House Republicans release articles of impeachment against Mayorkas

Washington — House Republicans released two articles of impeachment against Department of Homeland Security Secretary Alejandro Mayorkas on Sunday, formally unveiling the charges as they prepare to punish the secretary over the administration’s handling of the U.S.-Mexico border.

In a 20-page impeachment resolution, Republicans on the House Homeland Security Committee accused Mayorkas of “willful and systemic refusal to comply with the law” and a “breach of public trust.” The committee is set to meet on Tuesday to consider the articles.

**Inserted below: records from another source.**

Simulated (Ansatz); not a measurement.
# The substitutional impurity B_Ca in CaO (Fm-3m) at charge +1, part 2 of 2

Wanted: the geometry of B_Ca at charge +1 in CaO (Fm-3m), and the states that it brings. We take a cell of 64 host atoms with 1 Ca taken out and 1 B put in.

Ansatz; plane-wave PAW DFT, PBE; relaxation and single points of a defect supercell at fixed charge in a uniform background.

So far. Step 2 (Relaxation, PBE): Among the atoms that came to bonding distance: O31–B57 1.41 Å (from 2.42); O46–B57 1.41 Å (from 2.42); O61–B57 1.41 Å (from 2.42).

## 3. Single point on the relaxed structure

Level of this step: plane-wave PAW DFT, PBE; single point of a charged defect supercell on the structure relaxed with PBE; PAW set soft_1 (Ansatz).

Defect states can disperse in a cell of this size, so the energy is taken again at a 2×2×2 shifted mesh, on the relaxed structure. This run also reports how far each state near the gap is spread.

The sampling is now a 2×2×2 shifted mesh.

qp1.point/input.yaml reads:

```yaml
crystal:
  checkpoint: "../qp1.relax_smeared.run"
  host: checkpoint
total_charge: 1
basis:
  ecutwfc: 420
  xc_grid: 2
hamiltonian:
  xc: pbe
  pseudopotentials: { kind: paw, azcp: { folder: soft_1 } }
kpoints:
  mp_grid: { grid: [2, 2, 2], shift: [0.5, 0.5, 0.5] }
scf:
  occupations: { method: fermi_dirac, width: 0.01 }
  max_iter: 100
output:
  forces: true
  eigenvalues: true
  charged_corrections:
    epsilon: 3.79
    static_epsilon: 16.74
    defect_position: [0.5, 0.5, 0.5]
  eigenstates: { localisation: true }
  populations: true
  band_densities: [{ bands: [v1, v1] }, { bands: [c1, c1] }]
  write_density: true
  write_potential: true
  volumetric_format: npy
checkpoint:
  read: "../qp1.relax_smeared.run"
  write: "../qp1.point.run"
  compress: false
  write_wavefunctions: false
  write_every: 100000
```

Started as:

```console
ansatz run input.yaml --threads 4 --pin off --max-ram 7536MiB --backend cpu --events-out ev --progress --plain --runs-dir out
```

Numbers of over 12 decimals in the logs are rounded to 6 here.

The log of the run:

Republicans have repeatedly accused Mayorkas of failing to enforce the nation’s laws as a record number of migrants arrived at the U.S.-Mexico border. Democrats and the Department of Homeland Security have criticized the impeachment effort as a “baseless” political attack, citing experts who have testified that Mayorkas’ conduct did not rise to the level of “high crimes and misdemeanors,” the legal basis for impeachment under the Constitution.

The department responded to the articles in a 4-page memo on Sunday, calling the impeachment effort “a distraction from other vital national security priorities and the work Congress should be doing to actually fix our broken immigration laws.”

“They don’t want to fix the problem; they want to campaign on it,” the DHS memo said. “That’s why they have undermined efforts to achieve bipartisan solutions and ignored the facts, legal scholars and experts, and even the Constitution itself in their quest to baselessly impeach Secretary Mayorkas.”

The Mayorkas impeachment articles

The first article — willful and systemic refusal to comply with the law — said hat Mayorkas “has repeatedly violated laws enacted by Congress regarding immigration and border security.”

“His refusal to obey the law is not only an offense against the separation of powers in the Constitution of the United States, it also threatens our national security and has had a dire impact on communities across the country,” the impeachment resolution said.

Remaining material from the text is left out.